Saturday, March 16, 2019

More Thoughts on Other Religions, Their Relations with Buddhism and Hurt People

It's an interesting confluence of things these days; I'm reading more about the anti-12 Step movement on line, and the more I read, the more I'm appalled.  I'm appalled not simply because 12 Step treatment for compulsive behaviors is so prevalent in the US and so ineffective, but also because the adherents of 12 Step groups - which are legally and in every other way religions - tend not to look on other religions as on a par with their 12 Step practices.

You can see this by looking, for example, how Buddhism is occasionally represented on a site like, or my current bête noire,  one Ms. "InkyMama,"  who claims to be a "Buddhist" "meditation teacher" who is  "currently working on a forthcoming collection of meditations on the 12 Steps, the 4 Noble Truths, and the Eightfold Path." Despite her claims of being a "teacher," I haven't been able to verify that she has any credentials from anywhere to teach whatsoever. 

Some of her bilge has already been published on as so-called "guided meditations;" and basically her schtick is basically pulling out some aspect of Buddhism; and some aspect of 12 Step religions, and making an absurd claim that there's correspondence between these two different aspects of two different religions.   Now maybe in some varieties of Buddhism guided meditations have a place; but in the Zen school, it's almost entirely unheard of in my experience, at least, in terms of more authentic teaching, and Brad Warner explains why.   Although I've cheerfully upbraided Ven. Warner on some of his political meanderings and his super reliance on Dōgen, his commitment to authentic practice seems very strong.   I'll still continue cheerfully upbraiding though when the situation seems to warrant it. 

I've debunked her stuff chapter and verse elsewhere, but suffice to say here, anyone who's serious about Buddhist practice and has been in contact with 12 Step spiritual religious practices will eventually realize:

  • We Buddhists don't really have a "higher power."
  • We don't really have "character defects;" in fact the opposite is more true.
  • There's no "we" who are "powerless."
  • Buddhism can't really be warped into a 12 Step religious framework.
I could go on, but as I wrote elsewhere, maybe her cultural appropriation of Buddhism is good in the way that maybe Frederick Lenz's cultural appropriation might have been good in that it will spur people on to look for the real thing.  I hope so, because there is so much misinformation about Buddhism in 12 Step circles, and a growing realization that even Refuge Recovery is tainted with 12 Step - inherited Christian moralism and dualism.

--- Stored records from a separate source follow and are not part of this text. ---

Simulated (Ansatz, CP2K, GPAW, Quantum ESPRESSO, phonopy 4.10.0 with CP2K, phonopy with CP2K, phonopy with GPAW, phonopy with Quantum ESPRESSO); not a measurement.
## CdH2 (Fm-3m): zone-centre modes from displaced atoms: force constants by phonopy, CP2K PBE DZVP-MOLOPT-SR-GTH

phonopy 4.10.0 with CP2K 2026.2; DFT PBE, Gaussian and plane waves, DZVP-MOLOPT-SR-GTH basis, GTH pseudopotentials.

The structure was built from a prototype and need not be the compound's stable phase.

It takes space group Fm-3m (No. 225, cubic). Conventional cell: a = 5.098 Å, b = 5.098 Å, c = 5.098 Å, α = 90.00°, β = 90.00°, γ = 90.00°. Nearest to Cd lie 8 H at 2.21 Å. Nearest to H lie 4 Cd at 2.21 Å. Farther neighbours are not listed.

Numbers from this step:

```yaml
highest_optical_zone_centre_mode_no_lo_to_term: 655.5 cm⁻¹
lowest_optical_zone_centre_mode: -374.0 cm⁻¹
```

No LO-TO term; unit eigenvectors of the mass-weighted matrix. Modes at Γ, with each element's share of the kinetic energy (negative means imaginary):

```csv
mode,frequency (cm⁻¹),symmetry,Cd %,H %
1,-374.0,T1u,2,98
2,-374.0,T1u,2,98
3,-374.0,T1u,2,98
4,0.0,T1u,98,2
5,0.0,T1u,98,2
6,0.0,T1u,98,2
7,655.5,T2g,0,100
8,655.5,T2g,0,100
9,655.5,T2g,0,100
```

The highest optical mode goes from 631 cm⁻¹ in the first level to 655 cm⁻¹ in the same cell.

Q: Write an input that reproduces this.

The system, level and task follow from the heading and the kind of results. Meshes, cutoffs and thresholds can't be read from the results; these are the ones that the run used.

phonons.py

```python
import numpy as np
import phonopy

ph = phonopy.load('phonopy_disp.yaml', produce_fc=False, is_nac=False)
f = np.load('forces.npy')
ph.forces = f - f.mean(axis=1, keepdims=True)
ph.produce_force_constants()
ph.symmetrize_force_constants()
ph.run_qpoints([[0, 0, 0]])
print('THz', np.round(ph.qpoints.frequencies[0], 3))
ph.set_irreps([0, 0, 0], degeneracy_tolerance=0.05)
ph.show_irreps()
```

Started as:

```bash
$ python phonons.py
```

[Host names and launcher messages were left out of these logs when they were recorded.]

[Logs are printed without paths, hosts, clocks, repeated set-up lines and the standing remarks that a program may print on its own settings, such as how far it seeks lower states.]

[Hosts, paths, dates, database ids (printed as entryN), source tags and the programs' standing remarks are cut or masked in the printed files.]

Also though the confluence of this 12 Step distortion of Buddhism happened, it's not the only place where religious principles alien to Buddhism rub elbows with Buddhism.  I'm not going to delve into whether Roman Catholic priests should study or teach Zen - although I wouldn't be a student of such a teacher, preferring the original flavor to the Western appropriation.  But I would like to go back to the issue of Adam Tebbe, which I think hasn't gotten nearly the shrift it merited. 

Adam Tebbe was for a few years heavily associated with a kind of American Sōtō Zen Buddhism qua Tricycle qua TMZ.  There were, for a while a few teachers with whom he was associated, and indeed they blogged on his site.  Jundo Cohen gives him credit for propagating information about predatory teachers, although I think what Tebbe was really doing was becoming absorbed in the scandal, that is scandal blogging, as opposed to ferreting out new information, i.e., journalism.  I think it's sad that Tebbe was more or less unconciously aided and abetted by a couple of teachers here and there who I think didn't see a couple of warning signs which were more or less evident to anyone who questioned why the main focus of a site purporting to be an encyclopedic resource for "Zen" was so focused on what to me was scandal blogging.  Adam Tebbe was - probably still is - a hurting person, and somewhere along the way,  if his "testimony" is accurate - he seems to have had a psychotic break, or at least the language he's using to describe his experience is not inconsistent with having such a break.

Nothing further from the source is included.